The Works of the Rev. Jonathan Swift/Volume 11/From Jonathan Swift to William King - 4
TO ARCHBISHOP KING.
YOUR grace's letter of September 7, found me in Kent, where I took the opportunity to retire, during my lord Pembroke's absence with his new lady, who are both expected to morrow. I went afterward to Epsom, and returned but yesterday: this was the cause of my so long omitting to acknowledge your letter. I am ready to agree with your grace, that very wrong representations are made of things and persons here, by people who reside on this side but a short time, converse at second or third hand, and on their return make a vanity of knowing more than they do. This I have observed myself in Ireland, even among people of some rank and quality; and I believe your grace will proceed on much better grounds, by trusting to your own wisdom and experience of things, than such intelligence.
I spoke formerly all I knew of the twentieth parts; and whatever Mr. D—— has said in his letters about staying until a peace, I do assure your grace, is nothing but words. However, that matter is now at an end. There is a new world here; and yet I agree with you, that if there be an interregnum, it will be the properest time to address my lord treasurer; and I shall second it with all the credit I have, and very openly; and I know not (if one difficulty lies in the way) but it may prove a lucky juncture.
On my return from Kent (the night of the prince's death), I staid a few days in town before I went to Epsom: I then visited a certain great man, and we entered very freely into discourse upon the present juncture. He assured me, there was no doubt now of the scheme holding about the admiralty, the government of Ireland, and presidency of the council; the disposition whereof your grace knows as well as I; and although I care not to mingle publick affairs with the interest of so private a person as myself, yet, upon such a revolution, not knowing how far my friends may endeavour to engage me in the service of a new government, I would beg your grace to have favourable thoughts of me on such an occasion; and to assure you, that no prospect of making my fortune, shall ever prevail on me to go against what becomes a man of conscience and truth, and an entire friend to the established church. This I say, in case such a thing should happen; for my own thoughts are turned another way, if the earl of Berkeley's journey to Vienna holds, and the ministry will keep their promise of making me the queen's secretary; by which I shall be out of the way of parties, until it shall please God I have some place to retire to, a little above contempt; or, if all fail, until your grace and the dean of St. Patrick's shall think fit to dispose of that poor town-living in my favour.

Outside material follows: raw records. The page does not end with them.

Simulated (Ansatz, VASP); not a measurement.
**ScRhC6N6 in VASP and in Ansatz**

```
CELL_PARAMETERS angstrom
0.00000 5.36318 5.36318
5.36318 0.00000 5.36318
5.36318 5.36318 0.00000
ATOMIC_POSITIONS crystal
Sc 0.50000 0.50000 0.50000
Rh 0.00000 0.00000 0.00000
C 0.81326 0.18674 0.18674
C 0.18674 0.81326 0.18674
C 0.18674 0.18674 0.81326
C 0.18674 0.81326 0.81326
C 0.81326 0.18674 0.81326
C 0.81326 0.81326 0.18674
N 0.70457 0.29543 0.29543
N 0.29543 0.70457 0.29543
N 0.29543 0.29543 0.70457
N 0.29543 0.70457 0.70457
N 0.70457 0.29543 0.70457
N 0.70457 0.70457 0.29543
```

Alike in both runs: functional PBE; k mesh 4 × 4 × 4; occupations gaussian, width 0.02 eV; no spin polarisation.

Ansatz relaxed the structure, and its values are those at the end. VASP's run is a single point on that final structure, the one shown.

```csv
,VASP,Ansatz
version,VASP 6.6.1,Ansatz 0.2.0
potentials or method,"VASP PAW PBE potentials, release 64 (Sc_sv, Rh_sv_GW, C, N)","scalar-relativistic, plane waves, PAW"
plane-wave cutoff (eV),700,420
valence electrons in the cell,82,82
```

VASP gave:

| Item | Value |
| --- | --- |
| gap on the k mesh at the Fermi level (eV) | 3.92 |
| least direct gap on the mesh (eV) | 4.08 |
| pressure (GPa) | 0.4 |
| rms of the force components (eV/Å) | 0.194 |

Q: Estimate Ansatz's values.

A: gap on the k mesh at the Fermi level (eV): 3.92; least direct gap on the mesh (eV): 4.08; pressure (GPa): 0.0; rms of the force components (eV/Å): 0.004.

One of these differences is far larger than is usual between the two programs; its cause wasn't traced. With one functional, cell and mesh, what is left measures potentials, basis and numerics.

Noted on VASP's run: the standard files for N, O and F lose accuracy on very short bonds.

Upon this event of the prince's death, the contention designed with the court about a speaker is dropped, and all agree in sir Richard Onslow, which is looked on as another argument for the scheme succeeding. This I had from the same hand.
As to a comprehension which your grace seems to doubt an intention of, from what was told me, I can say nothing; doubtless, it must be intended to come to that at last, if not worse; but I believe at present, it was meant, that there should be a consent to what was endeavoured at in your parliament last session.
I thought to have writ more largely to your grace, imagining I had much matter in my head; but it fails, or is not convenient at present. If the scheme holds, I shall make bold to tell your grace my thoughts as formerly, under cover, because I believe there will be a great deal to be thought of and done. A little time may produce a great deal. Things are now in great suspense both at home and abroad. The parliament, we think, will have no prorogation. There is no talk of the duke of Marlborough's return yet. Speculative people talk of a peace this winter, of which I can form no prospect, according to our demands.